I’ve always tried to support my local area, using its services whenever I can. Previously I’ve praised the facilities at East Midlands Airport – which were never going to match anything that the big boys could provide – but at least the place ran efficiently.
But no more. There must be a dozen early morning flights today, and while all lanes in the security area are open, it still feels like a cattle shed. The staff are doing their best to get everyone through, but the process takes around 45 minutes; not great when you’ve already got up in the middle of the night. And now, due to its growing popularity, an extra few gates have been added. Not in the main building but a 15 minute walk away. Given that the gate to Berlin isn’t even listed until 30 minutes before the flight, it’s hardly surprising that some people barely make it in time.
Still, that’s the price you pay for budget travel. And Berlin’s “second” airport – Shoenfeld – isn’t much better. Twisty corridors lead to a baggage area with just two belts for six current flights. But my case arrives promptly, and it’s a relatively easy 45 minute journey into the city thanks to the extensive S-Bahn rail network.
The Leonardo Hotel near Friedrrichstrasse has an air of modern and functional; more of which later. First stop, though, is a little entrance to the city.
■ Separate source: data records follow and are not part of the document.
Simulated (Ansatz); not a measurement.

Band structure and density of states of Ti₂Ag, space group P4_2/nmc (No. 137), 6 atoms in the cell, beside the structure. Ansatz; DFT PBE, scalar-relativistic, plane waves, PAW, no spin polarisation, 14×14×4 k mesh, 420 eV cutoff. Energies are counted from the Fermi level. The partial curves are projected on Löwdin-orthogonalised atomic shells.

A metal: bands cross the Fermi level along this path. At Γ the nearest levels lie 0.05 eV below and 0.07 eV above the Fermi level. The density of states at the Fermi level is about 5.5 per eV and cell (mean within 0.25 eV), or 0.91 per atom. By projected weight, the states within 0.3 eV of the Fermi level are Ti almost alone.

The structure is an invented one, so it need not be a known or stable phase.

Even on a cloudy day, with spots of rain in the air, the Brandenburg Gate is impressive. And like every other big ticket tourist attraction around the world, it’s surrounded by the sounds of many (mainly European) languages, and tour guides promoting walks, cycle rides, horse drawn carriage tours and just about anything else. But despite the cacophony, there is an air of modesty. The are no tacky cafes or souvenir shops crowding the immediate area – though you don’t have to go too far to find them.
In the shadow of the Holocaust Memorial, a collection of solemn stone blocks stretching out across a plaza, is a parade of cheap coffee bars, kebab shops and gift stores. But it’s a welcome change from some locations I’ve visited, where only the high end eateries get a look in near the big sites.
Just a short walk away is the infamous Checkpoint Charlie, the epicentre of divided Berlin in the twentieth century. No irony, then, that fake troops pose for photos next to one of the biggest symbols of a city occupied by unwanted incomers.
There’s also a Checkpoint Charlie Museum, which I’d thought was well worth a visit, until I discovered that another nearby project has plotted the key points of the whole story on the street – free of charge. And the hoardings marked another example of local enterprise reclaiming the neighbourhood, in the form of an urban beach.